A second-grade science fair project on how people prefer to have their teeth pulled offered senior Destinee Johnson '14 a glimpse of her future. The new graduate is currently working on her master's degree at Stanford University in California. She was just awarded a 2015 Teaching Fellowship from the Knowles Foundation, joining a 5-year cohort of other STEM teachers.

“I love going to the science fairs and winning,” Johnson said with a grin.

The Anderson, S.C., native’s projects have of course evolved over the years, from a project on plants to her current research, in which she has spent the last two years studying cellular copper regeneration. In addition to being a biochemistry major graduate, Johnson was also a McNair scholar, service learning coordinator in the Honors Association, president of Omicron Delta Kappa, an Emerging Leader and a West Center fitness instructor. She also completed a WISE internship, where, as a summer intern, she assisted science teachers in local schools and worked on a research project.

But it was Johnson’s dedication to her field that earned her an invitation to the competitive DOW-MIT Access program, where she spent her October 2012 Fall Break learning about graduate school opportunities in science, the admissions process and funding education, applying for fellowships, exploring career paths, looking into the Cambridge/Boston area and networking with other students from across the nation.

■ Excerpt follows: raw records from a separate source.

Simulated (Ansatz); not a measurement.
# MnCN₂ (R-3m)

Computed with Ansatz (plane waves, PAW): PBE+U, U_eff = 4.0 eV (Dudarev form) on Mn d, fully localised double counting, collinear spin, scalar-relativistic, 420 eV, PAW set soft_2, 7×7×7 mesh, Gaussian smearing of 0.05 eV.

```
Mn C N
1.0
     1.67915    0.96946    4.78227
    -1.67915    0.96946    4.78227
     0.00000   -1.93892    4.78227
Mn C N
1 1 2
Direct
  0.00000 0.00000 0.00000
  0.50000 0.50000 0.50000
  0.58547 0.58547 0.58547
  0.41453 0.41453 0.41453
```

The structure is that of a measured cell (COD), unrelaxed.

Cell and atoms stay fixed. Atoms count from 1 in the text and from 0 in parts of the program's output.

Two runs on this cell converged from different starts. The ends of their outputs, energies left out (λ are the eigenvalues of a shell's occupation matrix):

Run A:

Johnson’s adviser and professors encouraged her to apply for the program. Days before, while waiting for news on if she had been accepted, Johnson said she had told a room mate how she needed to buckle down this year, in terms of study habits and course work.

“To get this just helped me realize I am on the right track,” she said, adding that she plans to work even harder.

As much as she loves science, Johnson actually intended to pursue a dance degree at Winthrop. However, after talking to professors during Orientation, she switched to science.

“I took general chemistry [with Dr. Nick Grossoehme], and I loved the class,” she said. “He encouraged me to look at chemistry. It was a good fit and it all worked out.”

In the summer of 2013, Johnson was doing double-duty: studying abroad in Italy for an international teaching experience and then participating in undergraduate research in chemical education at Miami University in Ohio. She will blog about both experiences.

Johnson knows she will eventually pursue a doctorate degree and plans to apply after graduation, but is also open to the many paths in which science can take her. She is considering teaching, researching or becoming an patent lawyer, although it seems as if teaching will win out. 

“There’s so much you can do in this field,” she said. “I’ve always had a passion for research. I’ve always had a passion for teaching. I tutor on campus. …That way, I can combine both my passions.”